Dishing out swear words is not my forte, but thankfully Shithouse is, for lack of a better word, the f**king s**t. It’s an eye-opening and audacious debut from writer/director Cooper Raiff that is filled with realized performances. Whether or not you love the moniker, peel an extra layer and you are in for one of a kind storytelling.
Alex (Cooper Raiff) is a sensitive freshman who is having trouble adjusting to college life in California. The Dallas native misses his loving mother (Amy Landecker) and younger sister, and one immediately assumes that they are probably his best friends.
Roommate Sam (Logan Miller), a layabout whose sole purpose is to attend parties and get wasted, is barely even an acquaintce (they assumedly get along because of their living situation). Alex’s only friend and confidante is his stuffed animal, and though he comes off as a loving human being, he has similar arrested development issues as Sam (in defense of Sam, college life and partying, from what I recall, almost go hand in hand).
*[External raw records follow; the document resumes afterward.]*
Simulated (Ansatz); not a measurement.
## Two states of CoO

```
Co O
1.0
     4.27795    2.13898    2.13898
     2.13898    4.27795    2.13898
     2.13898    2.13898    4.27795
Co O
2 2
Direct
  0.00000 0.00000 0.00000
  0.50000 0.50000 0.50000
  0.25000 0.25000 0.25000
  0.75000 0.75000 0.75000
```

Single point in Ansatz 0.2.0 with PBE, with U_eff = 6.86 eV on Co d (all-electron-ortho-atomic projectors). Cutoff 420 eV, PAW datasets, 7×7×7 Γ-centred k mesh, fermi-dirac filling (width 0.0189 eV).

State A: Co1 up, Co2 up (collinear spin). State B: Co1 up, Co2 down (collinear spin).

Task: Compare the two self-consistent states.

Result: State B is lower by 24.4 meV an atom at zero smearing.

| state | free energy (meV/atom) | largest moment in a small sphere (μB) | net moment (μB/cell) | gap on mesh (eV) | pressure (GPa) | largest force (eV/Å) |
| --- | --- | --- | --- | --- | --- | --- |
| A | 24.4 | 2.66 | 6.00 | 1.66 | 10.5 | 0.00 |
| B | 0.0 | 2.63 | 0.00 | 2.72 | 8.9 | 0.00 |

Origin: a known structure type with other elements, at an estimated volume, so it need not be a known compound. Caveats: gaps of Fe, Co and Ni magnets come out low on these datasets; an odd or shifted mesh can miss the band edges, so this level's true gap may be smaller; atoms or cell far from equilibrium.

The film was honored with SXSW’s Grand Jury Award for Best Narrative Feature, and if you want to experience Shithouse in all its storytelling glory, you can stop reading right here. Shithouse is highly deserving of that honor, and a big part of its allure is watching this story unfold and surprise you in many different ways. I will touch upon a couple of issues without spoiling the story in the succeeding paragraphs, but my main suggestion is you simply go in with a blind eye when it hits theaters and VOD October 16!
Alex’s life takes a turn for the better during an evening partying at the Shithouse (a fraternity home). There he meets Maggie (Dylan Gelula), and thier meet cute/awkward moment leads into a night that both will probably remember for the rest of their lives.
Unfortunately, moments are not the cure all for the redundancy and harsh realities of life. The next morning Maggie presumably wants nothing to do with Alex, and he tries latching onto her for dear life.
Here’s our Find Your Film review of Shithouse (Both Bruce Purkey and I praised the s**t out of it. Co-host Eric Holmes said it wasn’t his cup of tea).
Twenty-three-year-old Cooper Raiff has digested his share of cinema throughout his life, and the movie’s references to Gravity and 13 Going on 30 only bolsters that fact. The easy comparisons to Richard Linklater’s Before Sunrise is accurate, but the good news is Shithouse does not parrot what has come before.
Instead, Raiff gives us a fully fleshed out Alex. With such a close knit family as a support system, Alex gets a total pass for wanting to go home to Texas for some much needed nurturing and codepency! Maggie’s decision to separate from Alex and simply enjoy her college life is also understandable, and Shithouse perfectly conveys that there are two sides to every story.
With Raiff as the creator, the male gaze approach to this romantic comedy/drama could have been overwhelming, but Gelula’s heartbreakingly raw performance places everything in relative balance. Raiff effectively captures Alex’s social ineptitude and kindheartedness, but in an organic fashion he ultimately yields the floor to Gelula (Maggie, amidst all her doubts, comes off as more self-assured, so it makes total sense).
I’ve been covering movies since 1991, and Shithouse is the one film that absolutely transported me back to my college years. Being fully invested in my family during college may have detracted from a full enjoyment of that time, but ultimately that was my decision. Cooper Raiff understands the intricacies and challenges of building relationships, and some of these scenes may feel all too real for you as well.
The Devil All The Time and Once Upon A River are reviewed on CinemAddicts:
Shithouse hits theaters and VOD October 16, and the feature signals an intriguing new talent with Cooper Raiff and a budding actress in Dylan Gelula. I am sure Raiff and company are sick of the Before Sunrise comparisons, but if more films focusing on Alex and Maggie are in the offing, I will chant Richard Linklater until the cows come home.